Saturday, March 24, 2012
I Wuv Meetings
I like meetings. I do. I...I almost wuv them.
Being Presbyterian, I suppose this shouldn't come as a surprise. But here, I think it's important to insert a couple of important caveats.
I love short meetings. I'm getting something of a reputation on that front at my congregation. I do not like long meetings. I do not like them, Sam I Am, though I'm perfectly comfortable with Green Eggs and Ham.
The fact of the matter is that I find long, convoluted meetings to be a waste of the precious time God's given us on this beautiful little planet. Meetings are not, as I see it, the place to hash things out. That's what conversations are for, between two or three or four souls. You do that FTF or virtually with the folks you're working with. Need to really hash it out? Long conversations are great. They're awesome. Can't reach resolution? Well, table it, and work it out in the interstitial spaces between meetings. But if you're gathered to make a final decision or get feedback, it's not the time for exhaustive deconstructing. It's not time to explore all possibilities. If you get that done on the front end, then all rolls smoothly later.
I love efficient meetings. That means that meetings don't try to be worship. They don't try to be bible study, or leadership training. There are other places to do that. Meetings are business. A faith community just has to get that work done. I always and without fail begin and end with prayer, because church meetings serve the purposes of the Body. But I ditched the long meditation at the beginning of a meeting many a moon ago in my first call. After a year or so of it, I realized: I don't really want to do this. My session really doesn't want to do this. God will shed no tears if I stop doing this. So I just plain stopped.
The whole thing is God's work, if it's church, right? So why not just get right to it?
The two rules of thumb, for a working meeting, is that it shouldn't:
1) Ever run more than two hours. Ever. After two hours of focus, our brains are jello. We lose productivity. We stop gettin' 'er done. And so I make that a clear goal. Don't pack an agenda so it runs past two hours. That makes folks sad. So I keep an air horn in my bag, and when the meeting hits two hours, I sound it, and I keep sounding it until everyone leaves the room.

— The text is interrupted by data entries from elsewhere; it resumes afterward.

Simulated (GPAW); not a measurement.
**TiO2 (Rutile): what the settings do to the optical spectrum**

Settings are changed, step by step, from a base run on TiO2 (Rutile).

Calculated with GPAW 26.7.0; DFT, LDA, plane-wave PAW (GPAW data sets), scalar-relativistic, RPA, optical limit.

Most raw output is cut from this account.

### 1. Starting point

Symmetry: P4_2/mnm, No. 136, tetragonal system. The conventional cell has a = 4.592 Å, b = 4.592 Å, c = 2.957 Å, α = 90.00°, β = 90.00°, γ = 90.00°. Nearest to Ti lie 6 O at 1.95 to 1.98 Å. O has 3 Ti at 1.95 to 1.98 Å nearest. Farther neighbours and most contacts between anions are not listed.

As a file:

Well, that, and I try to moderate effectively. As of yet, I've not used my air horn. Don't believe I have it? Sigh. Ye of little faith. By that, I mean letting folks run a little bit if they want to, but calling it back after it's rambled a little bit. Here, it helps to have a small church with a right-sized leadership cadre. I also try...not always with success...not to yammer on too much myself. Outside of a sermon, I prefer not to get caught monologuing.
2) Ever run past nine o'clock at night. Every minute you go past Nineteen hunnred hours, you lose one percent of processing capacity. So at ten, you're at forty percent. By eleven, you're operating at a deficit.
OK, I totally made that up. But when you're running meetings of volunteers with jobs and kids and spouses that they haven't seen all day, cranking into the late evening just isn't respectful of the lives they're leading. How can I preach about living a life in balance if I don't model that value in my expectations of my Session?
It also doesn't help with decision making. I get sloppy at the end of a full day. So does everyone else. Sloppy is bad.
But efficiency is satisfying. It feels good. It feels right. Making that an operating norm for leadership teams takes some the dread out of being a part of such a team.
I love being around empowered teams. If a leadership team is operating well, every member of the group has a clearly delineated role, and respects and supports the roles of others. If a leadership group is big into second guessing and wordsmithing and trying to take control of the work of others, well, that's not so much fun. Things bog down, and meetings become endless slogs.
But if everyone basically trusts and empowers each other, the meeting hums along. Everyone reports in. People notice stuff, sure, and ask for clarification. But it's the clarification that comes from mutual accountability and support.
And it's not just the meeting that hums along. It's the organization. Being part of something like that is actually...fun.
Few things are more satisfying...even wuvable...than a good meeting.